DSurf: Scalable Computational Methods for 3D Printing Surfaces
Italy has possibly the most respected design community worldwide. "Made In Italy" products are known for their quality, functionality and elegance. But as a country, Italy is not as competitive in the large scale manufacturing of these products compared to oversea economies. 3D printers are bound to change all of that, shifting the manufacturing landscape from the production of many copies of identical objects to a market for unique, personalized designs.
3D printing requires no setup for producing different objects, so personalization comes at no cost. More importantly, printing time and cost are not related to surface complexity, allowing the production of highly detailed objects, with details within the 0.1 millimeter range. Multimaterial printers and hydrographics can combine materials of different optical and mechanical properties on the same object, allowing the fabrication of objects whose properties change at each surface location.

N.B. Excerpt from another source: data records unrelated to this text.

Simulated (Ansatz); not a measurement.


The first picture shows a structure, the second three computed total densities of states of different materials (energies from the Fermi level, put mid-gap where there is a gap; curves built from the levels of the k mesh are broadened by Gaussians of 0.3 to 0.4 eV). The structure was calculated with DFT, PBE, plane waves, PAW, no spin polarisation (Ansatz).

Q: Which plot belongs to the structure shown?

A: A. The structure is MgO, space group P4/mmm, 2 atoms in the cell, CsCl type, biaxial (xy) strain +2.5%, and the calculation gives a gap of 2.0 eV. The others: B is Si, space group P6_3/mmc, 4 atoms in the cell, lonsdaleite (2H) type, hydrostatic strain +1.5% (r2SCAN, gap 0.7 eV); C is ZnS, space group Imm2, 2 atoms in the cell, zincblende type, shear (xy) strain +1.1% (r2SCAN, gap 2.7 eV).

While printing hardware is evolving rapidly, design software is not taking advantage of these new capabilities, in particular the ability to mix materials at a sub-millimeter scale. Throughout this project, we will investigate scalable algorithms to design surfaces with patterns of predictable appearance and mechanical properties. We will validate these algorithms with physical measurements, and provide an open source implementation of our findings. We believe that this will change manufacturing entirely since the inherent advantages of 3D printing hardware will now be available to designers with our software. In particular:
- [WP1] we will compute the optimal mix of materials that approximates desired optical properties;
** [WP2] we will compute the optimal surface microstructure that approximates desired mechanical properties;
- [WP3] we will model structured patterns on surfaces for personalization;
- [WP4] we will transfer patterns to surfaces with computational hydrographics;
- [WP5] we will validate the printed objects by physical measurements using light domes;
- [WP6] we will provide an implementation ready for use.
In our prior work, we have already shown the feasibility of the various sub-problems with current printing hardware. But the algorithms we used are not practical, as they may take long time to compute low resolution surfaces. This project will improve significantly over the state of the art in two main areas. First, we propose to derive scalable algorithms for the solution of the above problems to reach the surface complexity that today's printers are capable of. Second, we will solve all these problems at once, since on an object all surface properties are printed together, so providing separate solutions has no practical impact. For this reason, we have assembled a large team of researchers with expertise in different areas. We are confident that we can address all remaining practical software issues for designers to take full advantage of the hardware they already have.